Holding my hand and a cup of hot cocoa, my daughter skipped with confidence onto a playground in a small town outside Atlanta. After a few minutes of observing, she ran off to play with some kids who were pretending to run away from bad guys. I spotted her near the swings with a little boy who had become the focus of attention of this group. They bestowed the boy with a nickname my daughter didn’t like, and she stood by him, coaching him on how to respond.
“Tell them you don’t like it! Tell them it isn’t right!” she kept saying. When the group of kids ran off, the boy extended his hand to my daughter and asked if they could be friends. They shook on it and ran off to play. Any parent would feel deep joy at this sweet encounter. I looked around to see if the boy’s parents took notice, while my daughter and her new friend sat chatting and looking through the boy’s notepad filled with drawings.
After a while, my daughter’s voice rang out as she came running toward me: “What is auster care, Mama?” I was jolted out of my daydreaming as I tried to comprehend her question. This is how my daughter learned about foster care, on the playground with a child whose parents could not be there. I learned that the boy was there with his siblings, including two toddlers and two special needs children. The kids live in different dormlike group homes with staffers who take shifts around the clock. Two weekends per month, a transport is arranged for the children to come to the same location so they can spend two hours together.

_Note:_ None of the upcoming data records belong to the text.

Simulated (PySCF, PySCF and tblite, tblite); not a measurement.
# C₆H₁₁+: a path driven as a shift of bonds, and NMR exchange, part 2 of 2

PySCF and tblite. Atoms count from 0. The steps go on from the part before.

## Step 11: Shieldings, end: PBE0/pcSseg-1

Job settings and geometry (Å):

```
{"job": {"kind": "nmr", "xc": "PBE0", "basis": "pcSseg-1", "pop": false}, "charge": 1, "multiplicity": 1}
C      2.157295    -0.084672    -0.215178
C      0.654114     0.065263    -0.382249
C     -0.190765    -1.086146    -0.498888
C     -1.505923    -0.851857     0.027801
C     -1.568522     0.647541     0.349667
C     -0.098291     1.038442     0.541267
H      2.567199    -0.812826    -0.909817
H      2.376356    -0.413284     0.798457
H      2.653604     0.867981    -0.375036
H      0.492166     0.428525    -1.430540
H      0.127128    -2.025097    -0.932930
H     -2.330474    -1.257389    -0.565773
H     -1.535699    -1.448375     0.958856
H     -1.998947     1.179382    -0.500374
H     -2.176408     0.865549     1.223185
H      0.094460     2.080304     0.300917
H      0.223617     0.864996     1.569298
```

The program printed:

This is how I was awakened to the reality that is in plain sight, although many of us rarely give it much thought. In Georgia, more than 11,000 children live in foster care, with only 7 percent transitioning to adoptive families. In the United States, an average of 420,000 children are in foster care on any day. But there are not enough foster parents, and for many kids, like the boy my daughter befriended, the only option is to live in an institution that provides basic necessities but usually no real attachment or love.
Beth Horwitz, a social worker and activist whose focus is on improving the lives of at-risk youth, recently gave an impassioned ELI talk on tapping the potential of the Jewish community to meet the need for foster parents. The truth is that while the Jewish community is deeply invested in raising and educating the next generation of Jewish children, we are not yet invested in foster care. Who better to step up to the plate than a people with a history of orphans with postwar trauma starting over and building anew?
In his book “Justice in the City: An Argument From the Source of Rabbinic Judaism,” Aryeh Cohen writes that to be a resident of a just community means hearing and seeing the injustice of the “stranger” as your own and sharing the burden. By interacting with people who would otherwise be invisible to us, we develop the consciousness that is necessary for action. How do we pay attention to the lives of children in the foster care system and see their predicament as part of our communal obligation? How do we remain open to the possibility of opening our homes to children whose lives are often complicated by trauma? Can we look at these kids as deserving a chance for repair?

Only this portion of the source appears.